ABOUT THE FILM
American car designer Carroll Shelby and driver Ken Miles battle corporate interference, the laws of physics and their own personal demons to build a revolutionary race car for Ford and challenge Ferrari at the 24 Hours of Le Mans in 1966.
I went into the theater knowing very little of the Ford, Ferrari rivalry, and not ashamed to admit it. I tend not to pay too much attention to testosterone driven contests. Race cars haven’t been on the top of my priority list in the last decade and a half, even though I had started training as a race car engineer many moons ago. Funnily enough though, I had just the night before given my team a ‘pit stop’ challenge to try and get the team to look at ways to improve speed and precision for higher performance. Anyway, low and behold, I turn up to the cinemas, and there’s a film all about high performance cars and pit stops. It was fate.
To those of you out there who couldn’t give a rats behind about loud cars being driven around a track in circles by a bunch of dudes, go and see the film anyway, for the bloody good performances. Damon who plays Shelby, is very likable, and grounds his fellow actor, Bales, who plays the cantankerous, and rebellious Ken Miles, marvelously. The leading lady, played by Catriona Balfe is also quite a character, a strong and principled wife who is well matched with Bales and gives him a run for his money. Well, actually, all the cast are great, even the beautiful to look at, Josh Lucas, who plays the most annoying villainous executive you have ever seen, and who will inspire you to have bad thoughts of maybe just gagging him with a bit piece of fruit.

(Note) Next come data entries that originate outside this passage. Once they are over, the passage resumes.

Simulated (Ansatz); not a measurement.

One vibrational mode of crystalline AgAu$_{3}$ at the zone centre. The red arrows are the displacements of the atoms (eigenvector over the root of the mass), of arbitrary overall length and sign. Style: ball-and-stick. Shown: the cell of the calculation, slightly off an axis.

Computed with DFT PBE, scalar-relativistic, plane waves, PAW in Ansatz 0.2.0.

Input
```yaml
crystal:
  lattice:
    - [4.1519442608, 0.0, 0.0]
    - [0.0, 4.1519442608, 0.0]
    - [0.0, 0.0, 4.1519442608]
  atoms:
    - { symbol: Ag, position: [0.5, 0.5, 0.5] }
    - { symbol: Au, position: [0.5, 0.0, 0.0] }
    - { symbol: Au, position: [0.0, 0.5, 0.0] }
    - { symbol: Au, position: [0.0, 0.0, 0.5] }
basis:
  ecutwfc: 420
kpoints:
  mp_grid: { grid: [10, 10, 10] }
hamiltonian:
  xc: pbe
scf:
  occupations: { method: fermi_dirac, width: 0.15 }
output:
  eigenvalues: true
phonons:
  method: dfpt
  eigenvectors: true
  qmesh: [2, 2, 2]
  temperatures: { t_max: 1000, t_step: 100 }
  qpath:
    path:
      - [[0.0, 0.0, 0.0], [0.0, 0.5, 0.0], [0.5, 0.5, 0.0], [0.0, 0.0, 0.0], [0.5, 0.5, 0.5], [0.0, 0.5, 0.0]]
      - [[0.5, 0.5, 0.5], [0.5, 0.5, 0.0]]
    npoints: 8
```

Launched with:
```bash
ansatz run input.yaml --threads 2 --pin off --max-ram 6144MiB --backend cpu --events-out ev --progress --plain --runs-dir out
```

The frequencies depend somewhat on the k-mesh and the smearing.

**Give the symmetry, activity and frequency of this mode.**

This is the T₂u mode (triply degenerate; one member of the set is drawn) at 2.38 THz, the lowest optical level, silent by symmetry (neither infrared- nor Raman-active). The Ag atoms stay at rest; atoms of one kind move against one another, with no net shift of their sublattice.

You know you have a well paced and well shot racing movie, when after one of the races, someone in the audience can’t help themselves but yell out “yeah” and fist pump the air. Just to be clear, that someone wasn’t me, though I was quite illogically doing my own fist pumping, inside. Of course, the film is slightly one-sided, in favour of the side that wins, but hey, that’s the nature of narrative story telling. If I wanted balance, I would go see a documentary. I’m not going to be precious about it, because who am I to be?
So, even from someone who thinks a car’s purpose is to get you from A to B, this one is definitely worth a special trip to the cinemas with maybe the whole family. It’s not your brainless, high octane Fast and Furious-type franchise, but is still highly entertaining.